When Microsoft DHCP Server Lies

Row of hard drives in a datacenter.

The Problem

Recently at work, we had an issue where one of our guest networks wasn’t allowing new hosts onto the network.  After some investigation, it appeared that we had simply run out of available IP addresses in the DHCP pool.  We added 100 addresses and thought we were done until we noticed that within seconds those 100 addresses had too been used.  Thankfully the IP address range for that subnet had plenty of headroom so we added another /24.

Unfortunately, within hours the new /24 was also consumed.  At this point we began to suspect a Denial of Service attack, but we were wrong.  Looking at the DHCP server for patterns or possibly spoofed MAC addresses we discovered something we weren’t looking for.  Having exported the current DHCP lease table to Excel, we noticed that there were only 900 or so records, but the DHCP server was reporting 2000+ used IP addresses.  This got us to distrust the GUI.

Digging Further

After some quick Google-Fu we found some Powershell commands to examine the DHCP database.
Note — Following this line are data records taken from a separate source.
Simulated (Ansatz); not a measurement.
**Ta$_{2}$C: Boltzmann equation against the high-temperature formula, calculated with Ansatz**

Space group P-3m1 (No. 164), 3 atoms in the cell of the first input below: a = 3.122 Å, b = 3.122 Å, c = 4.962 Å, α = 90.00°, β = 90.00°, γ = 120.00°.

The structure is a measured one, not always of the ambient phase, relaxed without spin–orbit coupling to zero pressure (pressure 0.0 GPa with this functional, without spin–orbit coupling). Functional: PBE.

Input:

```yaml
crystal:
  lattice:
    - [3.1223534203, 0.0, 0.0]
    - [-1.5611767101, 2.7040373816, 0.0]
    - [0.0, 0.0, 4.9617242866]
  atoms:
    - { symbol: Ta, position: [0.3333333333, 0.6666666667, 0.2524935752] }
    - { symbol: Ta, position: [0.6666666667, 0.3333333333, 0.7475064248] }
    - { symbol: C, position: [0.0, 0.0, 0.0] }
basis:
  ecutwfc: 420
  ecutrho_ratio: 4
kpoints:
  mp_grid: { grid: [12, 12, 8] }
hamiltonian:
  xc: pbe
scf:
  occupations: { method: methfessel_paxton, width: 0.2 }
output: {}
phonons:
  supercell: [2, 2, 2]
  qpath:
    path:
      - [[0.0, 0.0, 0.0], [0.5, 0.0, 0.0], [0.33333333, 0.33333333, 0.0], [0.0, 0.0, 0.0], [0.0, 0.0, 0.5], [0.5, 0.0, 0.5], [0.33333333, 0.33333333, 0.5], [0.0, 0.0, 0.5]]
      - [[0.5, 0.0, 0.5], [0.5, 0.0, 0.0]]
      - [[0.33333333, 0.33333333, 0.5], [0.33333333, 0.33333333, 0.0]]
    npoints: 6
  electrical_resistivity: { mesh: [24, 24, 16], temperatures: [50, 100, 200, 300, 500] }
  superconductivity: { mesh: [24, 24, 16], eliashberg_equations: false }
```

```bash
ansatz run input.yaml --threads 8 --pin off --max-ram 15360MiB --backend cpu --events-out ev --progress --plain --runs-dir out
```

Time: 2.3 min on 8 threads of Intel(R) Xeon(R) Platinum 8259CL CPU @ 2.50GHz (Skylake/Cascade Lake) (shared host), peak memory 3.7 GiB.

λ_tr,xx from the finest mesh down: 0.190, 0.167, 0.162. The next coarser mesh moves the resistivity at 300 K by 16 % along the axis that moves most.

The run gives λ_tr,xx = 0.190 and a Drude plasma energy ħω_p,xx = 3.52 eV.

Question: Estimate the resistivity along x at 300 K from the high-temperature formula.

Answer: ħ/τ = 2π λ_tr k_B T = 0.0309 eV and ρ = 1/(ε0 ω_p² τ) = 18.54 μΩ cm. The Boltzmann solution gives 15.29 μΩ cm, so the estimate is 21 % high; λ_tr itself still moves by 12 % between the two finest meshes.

Get-DhcpServerv4Lease -scopeid 10.1.2.0 -AllLeases | Select-Object IPAddress,LeaseExpiryTime,AddressState

What we noticed when running the Powershell was that it showed all 2000+ addresses.  The addresses that were missing from the GUI showed a state of Active, but their LeaseExpiryTime was old enough that the should have been in a state of Expired.  In reading the documentation to figure this out, we learned a few things.  First, when an IP Address is not renewed, Microsoft DHCP normally marks it as Expired, but it leaves it as unavailable for a grace period of 4 hours.  Within that time if the original host requests an IP it will be given back to it.  After 4 hours a scavenger process that runs hourly will mark the IP as Available and it will be put back into the pool for all new requests.  In our case though since they were marked as Active, the scavenger ignored the LeaseExpiryTime and never marked them as Available.  

To fix this situation we first tried running a PowerShell script to export the current database to CSV.  We used a text editor to remove all of the entries where the LeaseExpiryTime was less than the current lease time.  We then ran another PowerShell script to import the edited CSV to remove the old address leases.

Get-DhcpServerv4Lease -scopeid 10.1.2.0 -AllLeases | Select-Object IPAddress,LeaseExpiryTime,AddressState | Export-Csv -Encoding ascii -Path .\leases.csv

Import-Csv -Path .\leases.csv | Remove-DhcpServerv4Lease

Success!

Unfortunately this still did not mark the addresses as Expired or Available.  Some more Google-Fu led us to some indications that this might be related to issues with DHCP failover between this server and the standby.  We removed the failover relationship and tried the Remove-DhcpServerv4Lease command again. This time all of the addresses that were older than the LeaseExpiryTime were marked as Expired.  Four hours later they were all removed from the database and our IP pool was back to normal. 

I would like to say that this all happened within an hour or so, but it was in actuality spread out over 48 hours with 5 engineers chasing our tails.  Hopefully putting this out on the Internet will help someone else in the future.